The race started out in a typical fashion. My teammate sprinted to the front of the pack. I typically eased into a pace and worked my way to the front. Well, this particular race between mile 2 and 3 (it was a 3.1 mile race), I found myself in 2nd place. I looked ahead and knew who was in 1st, though I couldn't see him. I looked back and saw no one either. I had not expected this sort of scenario, especially in the state meet.
During my high school career, I had never felt good enough to beat my teammate. In my mind, if I could hang on to the top five places, then I would be doing good. At that point in the race, I had a decision to make. Would I push to try to catch up with my teammate in 1st place, or hang on to 2nd place. Sadly, I settled for 2nd. Don't get me wrong, 2nd place in the state meet is great, especially with one of the top four finish times overall that year (Classes 1A to 5A).
However, when I finished the race, I found out some good, yet disturbing news. I discovered that I finished behind the winner by less than 1 minute, maybe even less than 30 seconds. My teammate had a bad race due to not feeling well, but since I never saw him, I never tried to catch him. I was feeling great physically, but I had settled mentally with defeat, at least against him. Our team won the championship that day. We had top finishers in 1st, 2nd, 5th, 7th, 9th and 11th. Amazing. We were very excited, but a part of me really struggled with my personal defeat of giving in and "settling."
One of my life metaphors has been that far too often I have settled for less than God's best. My life hasn't been a complete disaster, since I am blessed with an amazing family, friends, etc. But, on numerous occasions, I have let fear, insecurity, feelings of inadequacy, impatience, selfishness, a lack of perseverance, and a weak sense of purpose hinder my ability and willingness to trust God's plans.
It's really quite annoying and disturbing. So, at age 38 in a new city, two years after a major marriage and personal tragedy, and starting over in my career in many ways, I am at a crossroads once again, some 20 years after that championship race. Will I settle for a good, decent life, or will I push for more (i.e. God's best) and not let personal failure hold me back?
Wearing an invisible A has heightened my tendency to "settle." Shame, regret, failure, betrayal - all of these things could hold me back if I let them. However, none of those thoughts and feelings are worth holding on to. Amy and my children deserve more; better. God's name deserves more; better. Putting my stubbornness and determination to work in my favor is worthwhile.
As Dave Ramsey says so well, "I am sick and tired of being sick and tired." I just finished reading a great book that has sparked my desire to NOT SETTLE. It is called, "Rhinoceros Success," by Scott Alexander. It is short, and to the point, but packs a punch. It spoke to me, like many books in the past, but I am at a different place in my life - a place that allows me to hear it, and hopefully take to heart.
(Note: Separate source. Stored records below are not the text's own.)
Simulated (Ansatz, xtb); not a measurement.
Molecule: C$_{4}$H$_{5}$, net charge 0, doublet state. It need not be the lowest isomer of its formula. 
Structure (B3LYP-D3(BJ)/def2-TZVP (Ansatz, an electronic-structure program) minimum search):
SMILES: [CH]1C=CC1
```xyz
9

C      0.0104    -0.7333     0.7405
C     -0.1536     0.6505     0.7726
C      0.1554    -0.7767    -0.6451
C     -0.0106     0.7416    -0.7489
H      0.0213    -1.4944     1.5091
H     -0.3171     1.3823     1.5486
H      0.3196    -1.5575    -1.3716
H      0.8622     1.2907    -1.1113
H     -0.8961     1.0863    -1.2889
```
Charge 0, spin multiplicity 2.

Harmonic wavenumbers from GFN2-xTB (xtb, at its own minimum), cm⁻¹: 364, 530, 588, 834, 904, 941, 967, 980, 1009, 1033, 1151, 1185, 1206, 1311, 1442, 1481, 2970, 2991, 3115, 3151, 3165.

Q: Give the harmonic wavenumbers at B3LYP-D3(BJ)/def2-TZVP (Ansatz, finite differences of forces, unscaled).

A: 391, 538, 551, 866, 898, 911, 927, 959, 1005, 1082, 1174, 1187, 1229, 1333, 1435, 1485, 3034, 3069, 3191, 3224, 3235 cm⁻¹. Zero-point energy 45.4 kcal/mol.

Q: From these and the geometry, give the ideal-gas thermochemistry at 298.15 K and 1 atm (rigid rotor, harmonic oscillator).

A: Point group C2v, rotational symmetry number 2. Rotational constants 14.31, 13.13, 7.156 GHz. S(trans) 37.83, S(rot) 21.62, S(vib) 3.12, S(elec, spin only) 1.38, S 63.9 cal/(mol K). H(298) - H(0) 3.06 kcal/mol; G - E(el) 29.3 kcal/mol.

Therefore, I say, "Enough settling. No more! "Lord, set me free. No matter what obstacles come my way, may I never settle for less than Your best. Fill me, change me, strengthen me, transform me, and do for me that which I am unable to do. Make a way when there seems to be no hope."
1 Corinthians 2:9 (NLT)
That is what the Scriptures mean when they say:
No eye has seen, no ear has heard, and no mind has imagined, what God has prepared for those who love Him.